Putting it into practice

The larger the project, the easier it is to explore different options.

At Playa District LA in Playa Vista, a sprawling 1.3 million-square-foot office campus, an on-site concierge can be called upon by anyone who works there to help with restaurant reservations, take care of a catering order, or book a haircut. There’s a weekly farmer’s market, and employees can take a spin, bootcamp or yoga class without going off campus. At C3, which features creative office space, there is a bocce court, dog run, high definition screens in the lobby, gourmet food trucks and terraced pavilion seating. That’s harder to replicate in a smaller setting, where more niche amenities can be tailored to the tenants.

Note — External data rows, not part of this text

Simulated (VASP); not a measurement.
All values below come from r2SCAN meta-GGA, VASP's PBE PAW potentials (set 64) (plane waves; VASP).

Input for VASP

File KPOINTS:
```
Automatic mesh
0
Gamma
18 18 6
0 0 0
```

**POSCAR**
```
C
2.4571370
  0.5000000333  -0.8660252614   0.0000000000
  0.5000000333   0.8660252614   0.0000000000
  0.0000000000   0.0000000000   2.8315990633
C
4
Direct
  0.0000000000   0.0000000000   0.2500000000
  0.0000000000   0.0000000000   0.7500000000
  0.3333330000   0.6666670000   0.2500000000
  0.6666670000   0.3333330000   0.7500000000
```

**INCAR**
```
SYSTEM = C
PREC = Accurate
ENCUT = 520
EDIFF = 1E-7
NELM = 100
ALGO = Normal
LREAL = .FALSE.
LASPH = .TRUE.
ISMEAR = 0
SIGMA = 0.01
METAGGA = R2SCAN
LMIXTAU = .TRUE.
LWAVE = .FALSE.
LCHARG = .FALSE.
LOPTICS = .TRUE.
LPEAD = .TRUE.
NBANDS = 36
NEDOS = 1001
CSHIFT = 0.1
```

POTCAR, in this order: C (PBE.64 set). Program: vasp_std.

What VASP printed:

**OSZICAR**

It’s not just an LA thing either; in San Francisco, workers at One Bush Street, owned by Tishman Speyer, can book a massage in the lobby or enroll the concierge to find a babysitter and plan a weekend getaway. In Minneapolis, building owner Accesso built the IDS Tower Club’s 6,200-square-foot lounge, on the 41st floor of the city’s tallest building, which already includes concierge services and fitness facilities.

Landlords are also realizing it’s no longer just the creative community or the tech and media firms who crave these amenities. A respected pioneering trendsetter, the Reserve LA, formerly a United States Post Office facility, sits on 20-acres surrounded by restored wetlands and a wildlife preserve adjacent to Playa Vista, an area being dubbed the new Silicon Valley. In Playa Vista, you’ve got the expected coterie of content creators and tech giants, but there are also tenants in more traditional industries — like financial firm William O'Neil + Co, Belkin, which makes tech products, and ICANN, a trade association. Traditional firms are becoming aware that their employees could easily be hired by tech companies, and that they need to start emulating that workplace environment, a place where employees could bring a dog to work, run on a Peloton treadmill, get a smoothie, or have their bikes fixed at the on-site bike shop.

Companies are also realizing that these amenities fuel a collaborative, dynamic atmosphere that can only lead to greater production and efficiency. That’s the one truth that remains unchanged — if you love where you’re at, you’ll do better. Because in the battle for the best workforce, the most priceless commodity is the employee, and companies want talent to feel cared for from the moment they step onto the campus.